A.  There are very strict rules under which a participant in a plan can withdraw money prior to retirement or service termination. Some plans allow for features such as loans, financial hardship distributions, and in-service distributions. In order to determine if these options are available and if you are eligible to take advantage of these options, please refer to your SPD or see your plan sponsor.


Q. I've heard other people talk about taking loans from their plan. What does this mean and can I do this?

A.  Loans are an optional feature in a plan that allows participants to borrow funds from their account and pay the money back with interest, within a set time frame (usually no longer than 5 years). Generally there is a minimum dollar requirement and many plans limit the number of outstanding loans to one. Not all plans offer this feature. If you have further questions regarding this feature, please refer to your SPD or see your plan sponsor.


Q. Do I have to pay taxes on withdrawals?
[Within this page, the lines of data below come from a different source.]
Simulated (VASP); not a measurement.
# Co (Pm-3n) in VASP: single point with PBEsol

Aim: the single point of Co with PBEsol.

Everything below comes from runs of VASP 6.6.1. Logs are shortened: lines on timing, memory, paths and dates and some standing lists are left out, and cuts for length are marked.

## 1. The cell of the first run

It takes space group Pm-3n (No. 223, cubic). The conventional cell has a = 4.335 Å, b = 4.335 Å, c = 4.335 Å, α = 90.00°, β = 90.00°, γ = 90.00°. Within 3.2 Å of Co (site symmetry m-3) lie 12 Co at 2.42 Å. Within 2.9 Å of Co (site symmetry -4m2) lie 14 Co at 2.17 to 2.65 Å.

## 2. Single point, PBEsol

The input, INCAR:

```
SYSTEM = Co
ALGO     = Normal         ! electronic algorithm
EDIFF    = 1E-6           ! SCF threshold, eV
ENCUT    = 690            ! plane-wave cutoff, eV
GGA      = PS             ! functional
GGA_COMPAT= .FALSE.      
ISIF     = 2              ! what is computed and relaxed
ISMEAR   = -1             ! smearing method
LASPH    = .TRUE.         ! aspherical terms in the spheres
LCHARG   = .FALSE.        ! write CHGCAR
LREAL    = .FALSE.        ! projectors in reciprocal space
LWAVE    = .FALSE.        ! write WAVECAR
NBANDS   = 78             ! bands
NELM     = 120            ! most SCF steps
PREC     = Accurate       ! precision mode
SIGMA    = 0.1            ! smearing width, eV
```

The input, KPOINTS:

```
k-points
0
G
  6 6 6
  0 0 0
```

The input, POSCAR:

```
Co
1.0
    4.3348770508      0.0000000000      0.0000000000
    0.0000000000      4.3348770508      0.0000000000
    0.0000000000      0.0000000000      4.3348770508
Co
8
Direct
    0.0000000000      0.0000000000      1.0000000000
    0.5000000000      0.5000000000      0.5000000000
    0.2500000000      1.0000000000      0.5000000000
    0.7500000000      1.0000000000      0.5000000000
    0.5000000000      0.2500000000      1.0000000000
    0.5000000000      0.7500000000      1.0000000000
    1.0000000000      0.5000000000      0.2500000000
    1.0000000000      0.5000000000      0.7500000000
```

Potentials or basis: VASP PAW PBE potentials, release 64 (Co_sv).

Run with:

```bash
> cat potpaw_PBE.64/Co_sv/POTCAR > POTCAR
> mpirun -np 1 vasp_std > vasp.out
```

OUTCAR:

A.  Distributions from retirement plans are generally taxable and may be penalized if the participant is under the age of 59 ½. All cash distributions (excluding loans) are taxable and subject to penalty.

To avoid tax consequences and penalties, a participant has the option to roll their accounts over to an IRA or other qualified retirement plan upon termination of service or retirement.

Loans are not taxed because the participant pays the loan amount, with interest, back to their account. If a participant defaults on their loan, they will be subject to taxes and penalties as if the loan was a distribution.